Tag Archives: Punctuation
In her blog, Maitresse, fellow Gridskipper contributor Lauren Elkin details the possibility of France banishing the semicolon (no word on where it would go, although the obvious guess is the island of Elba).
I don’t speak French (and I have the report cards from high school and college to prove it, although I am about to study it again). But in English the semicolon, while often misunderstood and misused, serves a unique purpose (joining two independent phrases without a conjunction).
It’s also useful when writing a comma-separated list and some of the items themselves contain commas. (For example, “I have lived in Washington, DC; Boston, MA; and Winston-Salem, NC.”) So it’s interesting to contemplate what English would be like without the semicolon.
Also, before reading Lauren’s post, I had no idea that languages might treat the same piece of punctuation differently.
Ok, you understand the plural and you understand the possessive, but what about the plural possessive?
While most writers have mastered how to make a noun plural and how to make it possessive, doing both often causes confusion. Here then is a simple primer (although as with most rules in English, numerous exceptions apply).
- Add an apostrophe followed by “s” (‘s) to the end of a noun to make it possessive if the noun is singular—it does not matter if the noun already ends in “s.” For example, “Dr. Suess’s books are popular.”
- Add just an apostrophe and no “s” if the noun is plural, possessive, and already ends in “s.” For example, “Telecenters’ services are vital in many communities in developing countries.”
The main use for quotation marks, of course, is to differentiate quotations and previously published material from an author’s original text. (When citing text that is three lines or longer, however, the standard convention is to offset and indent the excerpt without using quotation marks.)

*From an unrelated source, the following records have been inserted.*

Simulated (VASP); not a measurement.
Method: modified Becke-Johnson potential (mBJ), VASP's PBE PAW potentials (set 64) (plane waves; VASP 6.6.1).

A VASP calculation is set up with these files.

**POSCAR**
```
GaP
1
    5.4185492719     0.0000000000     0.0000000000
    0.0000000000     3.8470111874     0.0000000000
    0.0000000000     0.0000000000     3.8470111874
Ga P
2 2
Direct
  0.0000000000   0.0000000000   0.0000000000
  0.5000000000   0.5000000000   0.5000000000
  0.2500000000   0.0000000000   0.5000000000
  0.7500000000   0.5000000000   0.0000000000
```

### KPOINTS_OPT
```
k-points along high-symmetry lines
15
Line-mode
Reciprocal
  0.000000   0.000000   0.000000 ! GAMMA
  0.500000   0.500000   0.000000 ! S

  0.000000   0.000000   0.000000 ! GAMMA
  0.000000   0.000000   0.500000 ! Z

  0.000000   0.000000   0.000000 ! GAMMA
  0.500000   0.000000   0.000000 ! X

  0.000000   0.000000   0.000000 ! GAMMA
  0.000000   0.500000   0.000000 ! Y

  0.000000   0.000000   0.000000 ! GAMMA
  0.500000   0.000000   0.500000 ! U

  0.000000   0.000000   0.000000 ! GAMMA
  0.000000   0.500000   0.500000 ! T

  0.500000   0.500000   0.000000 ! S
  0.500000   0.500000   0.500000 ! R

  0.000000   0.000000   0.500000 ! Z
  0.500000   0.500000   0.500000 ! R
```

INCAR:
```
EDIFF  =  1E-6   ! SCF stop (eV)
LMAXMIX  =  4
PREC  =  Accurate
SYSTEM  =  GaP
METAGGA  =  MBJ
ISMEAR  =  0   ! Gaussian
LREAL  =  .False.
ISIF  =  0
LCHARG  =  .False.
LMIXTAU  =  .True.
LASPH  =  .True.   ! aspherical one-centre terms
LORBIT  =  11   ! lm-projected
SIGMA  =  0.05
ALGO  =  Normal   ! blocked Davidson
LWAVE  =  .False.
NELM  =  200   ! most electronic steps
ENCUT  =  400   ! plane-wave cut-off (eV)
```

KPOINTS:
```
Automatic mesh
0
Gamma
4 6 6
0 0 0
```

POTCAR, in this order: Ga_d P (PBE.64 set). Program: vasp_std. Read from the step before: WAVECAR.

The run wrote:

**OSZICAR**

Quotation marks also are used when referring to a word or phrase as the word or phrase itself and not what it means. For example:
USAID does not like its contractors to use the title “commercial sex workers” when referring to women who have sex for money because it believes the phrase destigmatizes the profession.
As for punctuation, periods and commas go inside the closing quotation mark regardless of whether or not they are part of the original quote. Unless they are in the text being quoted, however, colons, semicolons, question marks, and exclamation points belong outside of the closing quotation mark.
(Those rules for punctuation are for American English; in British style only punctuation that is part of the original quote goes inside the quotation marks. Yes, British style makes a lot more sense. But my website stats show that you probably aren’t British, so you’re stuck having to abide by the confusing and illogical American way.)
If a footnote or endnote accompanies the text, the reference number goes outside of the closing quotation mark.
And only use single quotation marks if text within a quotation needs a quotation mark.
Steve started to get jittery. He had just overheard his mom tell his dad, “And then Danny ran in and told me ‘Steve said a word you shouldn’t say.’”
Finally, do not use quotation marks for colloquialisms or buzzwords. According to The Elements of Style, “To do so is to put on airs, as though you were inviting the reader to join you in a select society of those who know better.” And no one wants to be thought of as “putting on airs.”
Continuing with with the same theme as my post on Friday, here is Jeff Chapman’s How to Edit Your Own Writing (Self-Editing). Chapman’s list goes beyond most suggestions in that it won’t just make your writing correct, it will make it better.
Buy the best thesaurus you can find. It helps if it has a “category” section that allows you to browse by large ideas. Read your creation and look up synonyms wherever you feel a better word might more accurately describe your ideas. Be careful though: keep in mind that your audience has a certain level of sophistication and might be turned away from words that are overly complex.
II. Similes and Metaphors
Add them where you can, but try to be appropriate within the context of your descriptions. Sometimes too broad a metaphor (or too flashy a simile) can distract from the actual thoughts of your storyline. Don’t mix metaphors by comparing something to a teapot only to compare it later to an automobile.
III. Dictionary Check
Go through your document and look up in a dictionary any words where you aren’t 101 percent sure of their meaning. I’ve surprised myself a couple of times when I have used a word repeatedly only to look it up and find it has another meaning entirely.
IV. Read Aloud
You don’t have to do this in front of other people. Surprisingly enough, even reclining on your sofa all alone you can immediately catch awkward phrasings and words that you are using too frequently.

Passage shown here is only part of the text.